Don't confuse marketing with sales. Marketing creates name recognition and generates interest in your company, while a sale is the interaction that turns leads into clients. A marketing department generates quality leads; a sales department closes the deal. Advertising, public relations, Web sites, brochures, job-site signs, and direct mail are all aspects of marketing; selling happens person-to-person with a prospect. You're not really in control of your business unless you are in control of your marketing.

Building Your Brand

What makes your business special? The answer to this question should be at the center of your marketing efforts. If you don't communicate the unique qualities of your business, your company won't be memorable, no matter how sophisticated your marketing campaign is.

In marketing, we talk about building brands, or ideas that are memorable and that generate interest within the marketplace. For instance, Simpson Strong-Tie is a powerful brand known by most builders. But what makes it so special? After all, it's just a bunch of bent metal products that almost any sheet-metal shop in the country could make, right? Well, no: The company's engineering and its full range of products help you do your job and make your job easier. It's the trust you have in the Simpson Strong-Tie brand that separates this company from its competition.

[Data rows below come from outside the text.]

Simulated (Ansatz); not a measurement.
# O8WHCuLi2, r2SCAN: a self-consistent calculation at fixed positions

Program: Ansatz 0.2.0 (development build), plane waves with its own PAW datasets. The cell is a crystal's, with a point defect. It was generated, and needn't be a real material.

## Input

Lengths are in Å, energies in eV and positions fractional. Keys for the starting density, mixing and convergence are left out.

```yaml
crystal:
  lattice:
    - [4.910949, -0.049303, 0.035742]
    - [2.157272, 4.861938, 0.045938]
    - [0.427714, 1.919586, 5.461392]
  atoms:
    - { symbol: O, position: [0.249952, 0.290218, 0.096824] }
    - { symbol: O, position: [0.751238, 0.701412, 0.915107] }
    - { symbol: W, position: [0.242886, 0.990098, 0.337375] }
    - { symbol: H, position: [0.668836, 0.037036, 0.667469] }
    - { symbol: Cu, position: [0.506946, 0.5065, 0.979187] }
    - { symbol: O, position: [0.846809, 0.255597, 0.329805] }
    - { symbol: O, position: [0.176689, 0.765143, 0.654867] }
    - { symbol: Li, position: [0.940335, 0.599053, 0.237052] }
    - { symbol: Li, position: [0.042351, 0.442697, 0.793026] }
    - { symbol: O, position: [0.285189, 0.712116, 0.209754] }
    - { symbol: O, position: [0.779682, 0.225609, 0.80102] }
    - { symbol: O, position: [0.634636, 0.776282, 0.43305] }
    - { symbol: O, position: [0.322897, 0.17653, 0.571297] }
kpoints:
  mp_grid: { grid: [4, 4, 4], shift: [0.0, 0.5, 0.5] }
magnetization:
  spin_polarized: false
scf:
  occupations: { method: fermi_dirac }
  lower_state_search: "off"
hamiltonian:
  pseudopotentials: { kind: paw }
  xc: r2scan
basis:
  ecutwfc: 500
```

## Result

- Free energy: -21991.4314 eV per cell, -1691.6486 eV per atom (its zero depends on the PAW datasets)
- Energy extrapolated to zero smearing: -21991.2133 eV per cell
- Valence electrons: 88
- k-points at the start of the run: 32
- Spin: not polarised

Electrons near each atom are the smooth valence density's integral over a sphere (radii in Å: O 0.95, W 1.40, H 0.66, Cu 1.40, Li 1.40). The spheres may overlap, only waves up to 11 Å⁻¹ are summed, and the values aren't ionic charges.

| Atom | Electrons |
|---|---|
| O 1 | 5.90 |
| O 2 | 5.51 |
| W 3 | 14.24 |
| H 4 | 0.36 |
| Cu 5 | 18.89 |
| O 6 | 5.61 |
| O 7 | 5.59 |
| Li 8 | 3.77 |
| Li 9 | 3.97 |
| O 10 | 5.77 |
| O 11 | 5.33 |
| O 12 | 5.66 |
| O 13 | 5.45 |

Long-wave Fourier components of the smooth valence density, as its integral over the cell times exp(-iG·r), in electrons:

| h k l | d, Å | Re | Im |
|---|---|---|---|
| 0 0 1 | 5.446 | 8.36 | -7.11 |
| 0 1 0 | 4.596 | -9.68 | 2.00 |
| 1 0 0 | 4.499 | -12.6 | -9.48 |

In the same way, you need to separate your company from your competition. There are a lot of remodelers and builders out there; your distinguishing characteristic can't be "quality work and great service at a fair price," because everyone says that. Most successful small- to medium-sized construction companies offer those benefits. So, again: How is your company special?

One of our clients, Harrell Remodeling, is a successful design/build residential remodeler in the San Francisco Bay area. Among the characteristics that make this company unusual is that the founder, Iris Harrell, happens to be a woman. Harrell Remodeling also has a unique company culture; it builds familylike relationships with its clients. To differentiate itself still further, Harrell Remodeling has chosen purple as its company color. The resulting impression is that everything about this company is special — it's a design/build firm, it's a construction company with a woman owner, it boasts a unique culture, and it outfits its crews in purple uniforms. While there are a number of residential remodeling companies in the same area, the perception is that there is no firm quite like Harrell Remodeling, because the company emphasizes these differences so effectively in its marketing program.

Don't Muddle Your Message

Your marketing materials should emphasize whatever it is that makes you different. Promoting the owner of the business is often one of the easiest ways to do this, because you can link the company's personality to that of the owner. The downside of this strategy kicks in when it's time to sell the business or retire. A powerful part of the brand leaves with the owner. That's why it's a better idea to emphasize your goals and plans for the business.

Not only do effective marketing tools highlight a company's unique qualities — they do it to the exclusion of almost everything else. To generate interest, your message must be simple and easy to understand at a glance. Mixing in "quality work and great service at a fair price" just creates noise and gets in the way of your real message. There is a time to communicate details, but it's not now — save them for the sales process (see "Nine Principles for Building a Powerful Brand").

A Good Logo Brings Focus to Your Brand

Whether you have $5,000 or $200,000 in your annual marketing budget, a balanced approach begins with a versatile company logo. An effective logo (sometimes referred to as a brand mark) should be visually striking and memorable and should work well in color and in black and white; in digital and print formats and on fabric; and in any size. A good logo should have a bit of art in it, too. Most of all, it should communicate your brand.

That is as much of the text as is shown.